Introduction to making charts with datawrapper

Chris Knox

chris@functionalvis.com

04 July, 2021

Datawrapper

Datawrapper is widely used by journalists, and was created by journalists, to

Enrich your stories with charts, maps, and tables.

  • It’s free (there is a paid plan but it targets larger organisations)
  • It provides well designed and sensible defaults making it easy to create a good-looking chart
  • Charts will continue online is you close your account
  • Fantastic blog - well worth reading to get you started thinking about what makes a good chart

Datawrapper has been seen in the wild in the New Zealand Herald, Stuff, RNZ, Newsroom, and The Spinoff. So it’s a useful skill to have in the New Zealand market.

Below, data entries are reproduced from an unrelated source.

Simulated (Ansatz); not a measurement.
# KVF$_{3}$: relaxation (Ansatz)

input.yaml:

(Yes I know these examples are slightly misleading - exactly why is left as an exercise for the reader)

Get some data

Go to Figure.NZ and search for Teenage fertility and go to this page

A line graph of the teenage fertility rate in New Zealand from 1962 until 2020. It is highest in 1972 and then drops dramatically until the mid-1980s after which it moves up and down a but generally falls

Remember the /data.csv trick - convert the url to https://figure.nz/chart/wYHyiilvB9uCUP8O/data.csv

Get the data to Datawrapper

  • You can just upload - or even copy-paste - your data into Datawrapper
  • But Figure.NZ + /data.csv lets us use Datawrapper’s Link external dataset feature

Screenshot of linking a Figure.NZ dataset into Datawrapper

Check & Describe

  • Click through to the Check & Describe tab

The Check & Describe tab is often where things go wrong

But the easiest way to see if they are correct is just to carry on

Screenshot of Datawrapper's Check & Describe tab showing the teenage fertility data from Figure.NZ

  • As the prompt says make sure your dates are green and your numbers are blue

Whoops

Screenshot of a broken line chart in Datawrapper. Extra data has been included in the plot.

Head back to Check & Describe and look for columns called Cell X and Cell Y

Screen of Datawrapper Check & Describe tab showing additional Figure.NZ metadata

The Datawrapper extract includes some meta-data to keep track of where the data came from. Hide those columns.

Screenshot of Datawrapper Check & Describe showing how to hide columns

And head back to the Visualize tab

Finally

That looks more like it

Screenshot of Figure.NZ teenage fertility chart reproduced in Datawrapper

Writing time

  • Getting the data into a chart is only the beginning
  • There are things to play with the improve the visual appearance of your chart
    • Or to make it worse or misleading
  • But focus on your words first
    • Why should readers look at this chart?
    • What story is the chart telling?